MONTREAL — Quebec’s major supermarket chains will all be flying the local produce banner again this summer, despite a tough start.
Glenn Acton, vice president of pricing and promotions for Maxi and Maxi & Co., a subsidiary of Loblaw Cos., said Quebec’s local season started about seven days late after a cold, wet spring, and there were losses in the first plantings of lettuce and potatoes.
With no local strawberries available as the deadline for his June 23 weekly flyer loomed, Pat Calabretta, senior director of purchasing and merchandising for Sobeys Quebec, said it was a challenge to set a price for the province’s 269 IGA stores since he had no idea what quantities he’d have when the flyer came out.
“Right now, our strawberry guys are saying there are none in the field,” Calabretta said on June 10.
“Do you put a price? If we get two weeks of super sunshine, growers are going to have too many berries.”

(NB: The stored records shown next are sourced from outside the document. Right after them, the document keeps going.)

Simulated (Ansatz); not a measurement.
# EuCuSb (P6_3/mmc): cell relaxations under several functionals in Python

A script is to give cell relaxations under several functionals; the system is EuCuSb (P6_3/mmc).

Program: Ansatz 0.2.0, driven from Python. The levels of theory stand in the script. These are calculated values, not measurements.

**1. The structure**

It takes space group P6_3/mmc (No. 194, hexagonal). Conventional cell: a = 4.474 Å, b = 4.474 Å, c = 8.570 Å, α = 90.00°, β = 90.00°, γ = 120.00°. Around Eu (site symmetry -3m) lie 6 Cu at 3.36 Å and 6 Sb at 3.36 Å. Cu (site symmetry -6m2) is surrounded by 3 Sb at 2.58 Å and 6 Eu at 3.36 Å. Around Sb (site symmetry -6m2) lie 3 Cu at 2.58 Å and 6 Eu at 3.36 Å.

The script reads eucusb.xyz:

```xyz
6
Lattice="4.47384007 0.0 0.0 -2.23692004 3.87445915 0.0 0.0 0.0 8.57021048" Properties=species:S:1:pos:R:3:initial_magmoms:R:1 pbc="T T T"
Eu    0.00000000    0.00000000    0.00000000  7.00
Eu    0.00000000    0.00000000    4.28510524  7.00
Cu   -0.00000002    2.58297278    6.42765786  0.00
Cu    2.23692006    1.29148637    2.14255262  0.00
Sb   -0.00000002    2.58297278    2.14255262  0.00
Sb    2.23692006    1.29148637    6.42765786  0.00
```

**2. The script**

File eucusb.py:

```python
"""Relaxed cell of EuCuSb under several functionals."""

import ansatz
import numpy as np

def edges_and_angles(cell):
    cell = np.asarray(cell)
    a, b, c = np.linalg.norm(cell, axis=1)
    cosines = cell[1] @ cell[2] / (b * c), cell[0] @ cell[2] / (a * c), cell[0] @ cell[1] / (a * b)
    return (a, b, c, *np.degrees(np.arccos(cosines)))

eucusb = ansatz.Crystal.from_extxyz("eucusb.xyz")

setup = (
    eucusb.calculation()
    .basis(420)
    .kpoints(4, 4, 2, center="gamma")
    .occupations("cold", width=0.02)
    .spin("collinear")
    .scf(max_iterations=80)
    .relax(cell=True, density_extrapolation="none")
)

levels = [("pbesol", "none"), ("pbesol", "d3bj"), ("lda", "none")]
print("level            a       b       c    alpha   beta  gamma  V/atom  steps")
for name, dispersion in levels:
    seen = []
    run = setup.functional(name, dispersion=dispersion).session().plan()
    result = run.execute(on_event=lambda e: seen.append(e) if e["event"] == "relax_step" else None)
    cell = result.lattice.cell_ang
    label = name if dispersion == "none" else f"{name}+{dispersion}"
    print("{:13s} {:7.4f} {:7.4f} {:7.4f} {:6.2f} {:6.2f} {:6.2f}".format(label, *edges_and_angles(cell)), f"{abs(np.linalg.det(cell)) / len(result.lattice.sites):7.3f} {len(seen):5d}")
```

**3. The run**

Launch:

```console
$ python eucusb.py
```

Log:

Metro stores began showcasing Quebec produce in store and in flyers on June 16, said Genevieve Gregoire, communications adviser for Metro Inc.
Gregoire said stores are being encouraged to order specific products, particularly strawberries, raspberries and corn, directly from producers to ensure they’re as fresh as possible.
In August, she said, Metro plans to feature 1.5-quart baskets filled with Quebec vegetables such as potatoes, carrots, green and yellow beans, field tomatoes, fava beans and cucumbers.
The new “Metro & Me” loyalty program will also be used to promote fresh produce this summer through extra points and bonus points, Gregoire said.
Cross promotions will include one with Metro’s Facebook fans, she said. IGA is also interacting with consumers through Facebook with its Vive la bouffe (Long live food!) icon, which announces the arrival of crops such as asparagus and directs fans to the IGA website for recipe ideas.
Acton said Loblaw will introduce new varieties of organic greenhouse tomatoes from Serres Sagami in St. Sophie, Quebec.
Aside from local produce, Metro plans to promote lesser-known melon varieties such as casaba, crenshaw, canary, santa claus, orange-flesh and galia during the summer, Gregoire said. Calabretta said he’s planning special promotions for stone fruit and tropical fruit.
Acton said demand for Caribbean produce such as roots is growing in Loblaw stores, especially in greater Montreal, and the company is expanding its offering and space dedicated to these vegetables.
While IGA has been committed to supporting local growers for many years, Calabretta said the program only works if the product is good and customers are happy.
“Once it starts affecting our specifications, then we have a problem,” he said.
“Consumers understand if local produce doesn’t look No. 1 because of the rain, but if it goes on for three or four weeks, or if the lettuce has a lot of earth on it, they don’t want excuses, they just want to buy lettuce that looks good and is good for them,” he said.